Destructive critics may say they are only interested in remodeling you into a better person by sharing a little constructive criticism. But in reality (these) critics . . . are intent on putting you down, tearing you down, punishing you, and manipulating you. Their brand of criticism does not nourish; it poisons . . .
When you are the target of another person's destructive criticism, the natural response is to become defensive. But in reality, the least effective way to respond to criticism is to defend yourself, make excuses, or counterattack . . .
Remind yourself that you are responsible to answer to God and to yourself, not to critical person. Being responsible to God, you look to Him for direction and approval. Being responsible to yourself you take ownership of your feelings, attitudes, and behavior. If you are aligned with God and with what He wants you to be, you don't need to fear criticism or try to justify your position. You have the power to make your own choices and grow through the experience of criticism.

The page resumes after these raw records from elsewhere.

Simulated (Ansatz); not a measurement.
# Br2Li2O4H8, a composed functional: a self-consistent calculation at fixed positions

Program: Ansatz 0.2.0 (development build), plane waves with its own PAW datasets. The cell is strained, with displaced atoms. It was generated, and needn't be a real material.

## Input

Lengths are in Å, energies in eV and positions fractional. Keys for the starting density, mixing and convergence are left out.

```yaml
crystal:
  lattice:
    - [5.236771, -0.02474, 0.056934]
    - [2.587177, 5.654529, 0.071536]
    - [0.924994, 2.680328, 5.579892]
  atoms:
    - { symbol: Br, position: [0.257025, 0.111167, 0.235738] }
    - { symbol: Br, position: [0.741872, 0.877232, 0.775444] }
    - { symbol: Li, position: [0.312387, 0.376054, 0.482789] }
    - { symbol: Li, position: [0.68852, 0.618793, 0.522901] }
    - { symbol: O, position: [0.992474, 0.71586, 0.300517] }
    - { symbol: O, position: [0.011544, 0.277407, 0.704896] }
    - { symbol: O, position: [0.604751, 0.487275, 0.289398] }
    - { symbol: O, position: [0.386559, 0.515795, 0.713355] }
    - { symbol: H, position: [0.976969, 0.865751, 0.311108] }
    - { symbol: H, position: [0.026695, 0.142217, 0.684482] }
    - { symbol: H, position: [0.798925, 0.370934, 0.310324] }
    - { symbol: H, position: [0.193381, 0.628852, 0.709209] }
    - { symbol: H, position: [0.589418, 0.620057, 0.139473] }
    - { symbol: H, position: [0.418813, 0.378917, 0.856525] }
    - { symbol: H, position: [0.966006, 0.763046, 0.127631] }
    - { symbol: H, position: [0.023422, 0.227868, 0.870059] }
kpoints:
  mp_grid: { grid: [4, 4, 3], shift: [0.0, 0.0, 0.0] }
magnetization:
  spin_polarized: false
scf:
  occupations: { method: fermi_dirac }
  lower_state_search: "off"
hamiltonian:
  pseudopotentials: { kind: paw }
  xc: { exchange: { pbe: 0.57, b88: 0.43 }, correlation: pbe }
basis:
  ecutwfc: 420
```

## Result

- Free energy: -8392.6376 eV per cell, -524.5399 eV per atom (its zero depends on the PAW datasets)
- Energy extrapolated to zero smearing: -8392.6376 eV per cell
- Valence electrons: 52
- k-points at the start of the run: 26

As a non defensive person, you respect and feel good about yourself. You believe in your worth and your capabilities. You possess your own identity and sense of security. Being non defensive, you can listen to others more objectively and evaluate better what they are saying, even when they express themselves in a negative manner. You can accept the critical person for who he is, even if you don't agree with him. You can accept his right to see the world as he sees it, whether or not it coincides with your view. You're able to relate to him without making disparaging comments or negative judgments about him. (From How To Get Along with Almost Anyone by H. Norman Wright)
APPLICATION What is your first response to criticism? Are you thin-skinned, touchy, or sensitive? Ask God to help you listen with interest. Take the criticism, evaluate it, and apply what will be helpful.
EXPLORATION Criticism -- Job 6:24; 19:3-5; Proverbs 10:17; 27:6.